On Saturday night, I was walking on Middle Path when a car passed on Gaskin Avenue — windows down, full of students, a familiar horn section blasting. The initial song break kicked in, and everyone in the car started singing: “Do you remember?” Though I’m certain no one could hear me, I answered, “the 21st night of September…” A crisp fall night, a beautiful sunset, the music of Earth, Wind and Fire playing off in the distance; what more could a college president ask?
As anyone who has been to a wedding in the past 40 years knows, “September” is the quintessential dance song, with a groove that seems to go on forever. The song exudes joy (there’s a reason why it was chosen for the end credits to the animated movie “Trolls”). But I’ve always felt a tinge of sadness or longing there as well, as if the song is recapturing a joy that has been lost.

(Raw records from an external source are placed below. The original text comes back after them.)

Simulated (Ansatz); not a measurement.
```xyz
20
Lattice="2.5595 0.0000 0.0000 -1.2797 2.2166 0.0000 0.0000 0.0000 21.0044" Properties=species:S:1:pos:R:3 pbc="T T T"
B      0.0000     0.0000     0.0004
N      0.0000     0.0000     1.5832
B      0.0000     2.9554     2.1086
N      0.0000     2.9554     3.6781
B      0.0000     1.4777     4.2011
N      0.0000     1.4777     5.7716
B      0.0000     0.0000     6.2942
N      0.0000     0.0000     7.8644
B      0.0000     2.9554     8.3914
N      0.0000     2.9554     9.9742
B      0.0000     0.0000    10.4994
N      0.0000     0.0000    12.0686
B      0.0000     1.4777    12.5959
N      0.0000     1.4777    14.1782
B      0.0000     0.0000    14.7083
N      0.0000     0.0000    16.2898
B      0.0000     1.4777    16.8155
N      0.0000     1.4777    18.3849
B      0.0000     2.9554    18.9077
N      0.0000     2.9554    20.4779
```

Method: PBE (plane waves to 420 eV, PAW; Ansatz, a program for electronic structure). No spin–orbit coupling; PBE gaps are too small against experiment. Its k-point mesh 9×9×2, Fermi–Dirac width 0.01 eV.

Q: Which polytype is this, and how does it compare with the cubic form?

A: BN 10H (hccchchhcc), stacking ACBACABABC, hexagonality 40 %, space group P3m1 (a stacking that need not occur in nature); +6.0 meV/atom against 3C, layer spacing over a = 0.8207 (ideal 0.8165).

There is a Portuguese term for this feeling — saudade, a word that is difficult to translate into English, but that captures that combination of happiness and emptiness — what some call the love that remains after someone has gone. Saudade is associated most closely with Portuguese and Brazilian poetry and music, including work by Antônio Carlos Jobim and the great Cape Verdean singer Cesária Évora. But lately, I’ve heard and felt saudade in the music of Earth, Wind and Fire.
First, some background. As I have written before, I grew up in a house of 1970s-era R&B, so it should come as no surprise that I have formative memories of Earth, Wind and Fire. I vividly remember not just the grooves of the music, but also the band’s amazing costumes, their hair, the epic album artwork with mystical symbols. So it is inevitable that the music to me conjures up memories and feelings about my youth, my family and growing up.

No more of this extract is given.